For those of us at Illinois State University graduating in just under a week, the pressure to figure out the next step can feel more intense than ever.
Some students move directly on to grad school, some are lucky enough to already have a job in their field lined up and waiting for them, but many others still are unsure where the future will take them in the next year, month or even week.
While not having a job lined up after graduation can feel like a personal failure, it definitely isn’t indicative of your capability or whether you will be successful further down the road, and it’s more common than you think.
Research conducted by the National Association of Colleges and Employers shows the average college graduate who does not leave school with a job will spend 7 1/2 months looking for one.
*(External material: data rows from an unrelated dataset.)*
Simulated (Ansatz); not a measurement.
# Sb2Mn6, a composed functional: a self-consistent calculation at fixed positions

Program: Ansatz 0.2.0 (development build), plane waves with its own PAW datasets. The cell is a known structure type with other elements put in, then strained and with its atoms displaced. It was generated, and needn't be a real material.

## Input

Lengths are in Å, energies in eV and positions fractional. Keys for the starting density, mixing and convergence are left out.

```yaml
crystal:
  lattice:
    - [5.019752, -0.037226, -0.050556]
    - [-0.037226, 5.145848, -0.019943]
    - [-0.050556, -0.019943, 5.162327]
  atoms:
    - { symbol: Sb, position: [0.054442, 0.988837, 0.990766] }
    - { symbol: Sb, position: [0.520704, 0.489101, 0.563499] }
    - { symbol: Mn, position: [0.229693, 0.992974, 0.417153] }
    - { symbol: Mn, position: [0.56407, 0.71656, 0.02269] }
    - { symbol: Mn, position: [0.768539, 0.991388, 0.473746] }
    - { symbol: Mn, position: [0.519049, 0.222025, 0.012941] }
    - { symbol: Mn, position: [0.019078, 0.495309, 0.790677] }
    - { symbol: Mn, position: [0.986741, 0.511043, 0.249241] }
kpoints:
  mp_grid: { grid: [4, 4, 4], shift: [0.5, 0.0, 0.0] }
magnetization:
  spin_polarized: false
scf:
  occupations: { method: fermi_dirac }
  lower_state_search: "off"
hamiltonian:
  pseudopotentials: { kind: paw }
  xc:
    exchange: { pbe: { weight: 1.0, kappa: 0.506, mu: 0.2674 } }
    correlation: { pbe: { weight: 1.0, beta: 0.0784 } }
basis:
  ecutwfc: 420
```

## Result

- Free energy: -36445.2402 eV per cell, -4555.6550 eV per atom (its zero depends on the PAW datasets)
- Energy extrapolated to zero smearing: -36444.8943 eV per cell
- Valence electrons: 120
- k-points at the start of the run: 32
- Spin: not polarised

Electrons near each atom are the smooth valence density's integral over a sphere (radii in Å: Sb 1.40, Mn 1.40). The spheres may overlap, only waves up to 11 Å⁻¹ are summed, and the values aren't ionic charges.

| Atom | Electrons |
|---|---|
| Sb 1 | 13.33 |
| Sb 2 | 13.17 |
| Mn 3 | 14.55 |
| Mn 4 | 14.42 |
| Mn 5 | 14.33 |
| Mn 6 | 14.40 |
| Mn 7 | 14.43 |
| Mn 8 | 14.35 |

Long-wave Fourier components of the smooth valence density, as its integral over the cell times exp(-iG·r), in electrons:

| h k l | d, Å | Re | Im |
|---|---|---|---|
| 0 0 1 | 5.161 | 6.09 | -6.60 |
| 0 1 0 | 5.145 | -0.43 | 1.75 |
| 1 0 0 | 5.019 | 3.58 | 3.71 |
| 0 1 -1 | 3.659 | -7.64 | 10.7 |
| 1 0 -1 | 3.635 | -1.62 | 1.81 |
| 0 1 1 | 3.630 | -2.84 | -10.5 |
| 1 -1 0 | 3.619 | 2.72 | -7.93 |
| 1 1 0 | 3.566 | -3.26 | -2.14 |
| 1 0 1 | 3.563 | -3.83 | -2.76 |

An article by Forbes magazine asking the question “Why Are So Many College Graduates Unemployed?” says that “new graduates who enter the work force have done nothing wrong. They are certainly not lazy. They were simply given one path, one option in life: go to school, get a degree and then you can get a job.”
We have been part of the education system our entire lives, where everything has been spelled out for us in a very systematic way. We are used to getting more or less instant results and feedback in our classes, and having a strict schedule of how and when we are supposed to work.
The truth is, the real world just doesn’t work that way. It’s okay to spend time doing something that isn’t what you went to school for, and time spent doing so isn’t wasteful. It’s an opportunity to grow and learn something different that might change you in ways you never would have expected. It may give you new ideas to tackle your dreams and goals in innovative new ways.
The problem isn’t you — the problem is the fact that you are expected to start paying your loans and answer to society immediately after you graduate.
Students that have families that are in a financial situation to help them after college have an incredible advantage over students who have been paying for it themselves throughout the years, and now have to pay for housing, loans and bills on top of that.
While our country still seems to be a long way from figuring out how to help young people pay for college, it’s important to remember that if you don’t have a job after graduation it’s not your fault and it’s not alone.
Grow through what you go through and take all the ups and downs in stride. We all succeed at different speeds, but no matter what, everyone in the class of 2019 at ISU has done something they should be proud of.